Soon everyone might be using the renminbi

Over the past couple years China has been making strides to expand the use of the renminbi for international trade as apposed to using the US dollar as an intermediary. With a growing Chinese economy and a weakening USD, increased use of the renminbi protects global trade from the desperate moves made by the US Federal Reserve. The Financial Times reports on this big economic development:

China plans to create a special zone to experiment with currency convertibility in Shenzhen, the city where it introduced key economic reforms three decades ago.

The measure will enable Hong Kong banks to lend renminbi directly to companies in Qianhai Bay – a new economic zone on a peninsula across the water from Hong Kong – according to Chinese state media.

Analysts say the experiment could prove as critical to eventually dismantling capital controls as Deng Xiaoping’s reforms were to opening China to the world.

Foreign institutions have also been given a limited but growing array of investment options for their renminbi holdings, such as Hong Kong’s dim sumbond market and a programme for buying Chinese equities.

Liu Ligang, an economist at ANZ, said the risks of the latest measure were greater than those attached to the 1980s opening.

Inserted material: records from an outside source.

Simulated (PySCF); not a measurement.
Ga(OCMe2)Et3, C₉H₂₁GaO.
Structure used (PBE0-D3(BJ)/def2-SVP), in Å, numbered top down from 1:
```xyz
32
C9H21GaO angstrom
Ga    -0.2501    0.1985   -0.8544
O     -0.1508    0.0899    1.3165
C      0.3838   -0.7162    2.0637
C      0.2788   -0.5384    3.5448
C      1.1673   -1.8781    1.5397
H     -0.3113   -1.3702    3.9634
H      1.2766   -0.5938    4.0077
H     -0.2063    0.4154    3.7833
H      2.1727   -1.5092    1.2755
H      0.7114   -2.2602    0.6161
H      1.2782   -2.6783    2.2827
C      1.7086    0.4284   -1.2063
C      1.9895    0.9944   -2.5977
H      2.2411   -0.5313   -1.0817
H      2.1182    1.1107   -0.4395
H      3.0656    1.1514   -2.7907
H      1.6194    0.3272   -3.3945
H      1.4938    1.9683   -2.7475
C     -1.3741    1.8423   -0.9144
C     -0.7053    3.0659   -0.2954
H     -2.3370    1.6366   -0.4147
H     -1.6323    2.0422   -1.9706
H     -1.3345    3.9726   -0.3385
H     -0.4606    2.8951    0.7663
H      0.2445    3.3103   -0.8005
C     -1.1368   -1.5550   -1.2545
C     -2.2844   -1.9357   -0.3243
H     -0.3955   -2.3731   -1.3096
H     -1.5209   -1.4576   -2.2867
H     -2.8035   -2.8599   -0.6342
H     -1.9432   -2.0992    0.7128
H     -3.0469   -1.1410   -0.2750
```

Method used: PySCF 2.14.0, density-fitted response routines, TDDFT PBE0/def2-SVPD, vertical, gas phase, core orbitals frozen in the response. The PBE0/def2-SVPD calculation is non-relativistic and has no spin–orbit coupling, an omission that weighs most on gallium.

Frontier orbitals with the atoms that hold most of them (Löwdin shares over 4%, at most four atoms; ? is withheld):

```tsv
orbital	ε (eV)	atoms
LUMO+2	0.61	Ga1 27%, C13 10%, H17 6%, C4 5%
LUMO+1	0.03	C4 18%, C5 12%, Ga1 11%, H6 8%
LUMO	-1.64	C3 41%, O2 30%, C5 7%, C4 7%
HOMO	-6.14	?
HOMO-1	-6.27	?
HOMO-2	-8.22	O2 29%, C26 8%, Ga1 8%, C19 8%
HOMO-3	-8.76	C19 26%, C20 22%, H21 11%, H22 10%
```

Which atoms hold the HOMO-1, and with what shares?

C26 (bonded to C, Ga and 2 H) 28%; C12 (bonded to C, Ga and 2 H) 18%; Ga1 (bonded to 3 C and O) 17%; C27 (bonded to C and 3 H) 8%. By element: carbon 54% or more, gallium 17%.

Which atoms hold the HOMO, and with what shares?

“Money is fungible. Like water, it flows to low levels. So if money can flow from Hong Kong to Qianhai, the money will flow from Qianhai to other parts of China that can offer higher returns.”

He said China had to ease its control of interest rates and deepen the domestic bond market before opening the capital account to lessen the risk of speculative capital rushing in and local companies accumulating dangerously big foreign debts.